Design an ads ranking ML system
Company: Snapchat
Role: Machine Learning Engineer
Category: ML System Design
Difficulty: medium
Interview Round: Onsite
## Prompt
You are designing an **ads ranking** system for a large consumer app (feed/search entry point). For each request, the system receives a user context and a set of eligible ads/candidates and must return a ranked list of ads.
### Requirements
- Primary business goal: maximize long-term value (e.g., revenue) while maintaining good user experience.
- Must handle multiple optimization targets such as **CTR**, **CVR**, and **expected revenue**.
- Latency budget: tens of milliseconds for the ranking stage (assume candidate generation is separate).
- Strong emphasis on ML aspects: **feature design**, **training data**, **modeling choices**, and **multi-task learning**.
### Questions to answer
1. What features would you build (user/ad/context/cross features) and how would you generate and keep them fresh?

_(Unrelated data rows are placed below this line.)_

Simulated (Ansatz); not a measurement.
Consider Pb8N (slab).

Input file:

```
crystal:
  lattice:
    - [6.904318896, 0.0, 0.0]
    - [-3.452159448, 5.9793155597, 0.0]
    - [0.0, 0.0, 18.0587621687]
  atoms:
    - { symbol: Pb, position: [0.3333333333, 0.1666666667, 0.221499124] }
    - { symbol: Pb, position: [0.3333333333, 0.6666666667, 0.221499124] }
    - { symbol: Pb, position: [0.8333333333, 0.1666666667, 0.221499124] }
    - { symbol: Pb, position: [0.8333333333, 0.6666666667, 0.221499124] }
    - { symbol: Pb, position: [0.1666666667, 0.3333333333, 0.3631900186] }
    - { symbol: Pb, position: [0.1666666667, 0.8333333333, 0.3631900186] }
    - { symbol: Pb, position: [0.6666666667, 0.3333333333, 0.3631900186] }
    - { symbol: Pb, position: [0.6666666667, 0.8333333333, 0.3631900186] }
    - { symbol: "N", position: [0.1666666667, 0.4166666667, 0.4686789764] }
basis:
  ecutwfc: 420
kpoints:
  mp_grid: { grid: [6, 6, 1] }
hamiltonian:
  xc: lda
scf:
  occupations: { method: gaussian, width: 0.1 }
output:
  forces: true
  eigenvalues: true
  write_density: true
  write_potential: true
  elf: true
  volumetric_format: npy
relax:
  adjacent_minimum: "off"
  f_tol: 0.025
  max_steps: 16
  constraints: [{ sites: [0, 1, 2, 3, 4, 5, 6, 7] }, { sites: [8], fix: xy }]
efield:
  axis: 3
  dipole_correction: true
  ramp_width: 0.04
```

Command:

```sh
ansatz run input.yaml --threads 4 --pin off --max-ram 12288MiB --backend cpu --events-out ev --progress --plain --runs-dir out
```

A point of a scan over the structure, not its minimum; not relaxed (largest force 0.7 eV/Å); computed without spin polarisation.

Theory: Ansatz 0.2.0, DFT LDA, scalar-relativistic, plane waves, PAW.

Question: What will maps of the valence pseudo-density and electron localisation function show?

2. How would you define labels and build training data given bias from the existing ranker (position bias / selection bias)?
3. Propose a ranking model and explain how you’d combine multiple objectives (e.g., CTR + CVR + value). If using **multi-task learning**, describe the architecture and loss.
4. How would you evaluate the model offline and online? What key metrics and guardrails would you use?
5. How would you handle practical issues: cold start, delayed conversions, distribution shift, and feature leakage?
Quick Answer: This question evaluates a candidate's ability to design a low-latency ads ranking machine learning system, including feature engineering and freshness, training-data construction under position and selection bias, multi-objective modeling and multi-task architectures, and production issues like cold start, delayed conversions, distribution shift, and feature leakage. It is commonly asked in ML System Design interviews for Machine Learning Engineer roles to assess trade-offs between long-term business metrics and user experience, evaluation and guardrails for offline and online experiments, and both conceptual understanding and practical application in engineering and modeling decisions.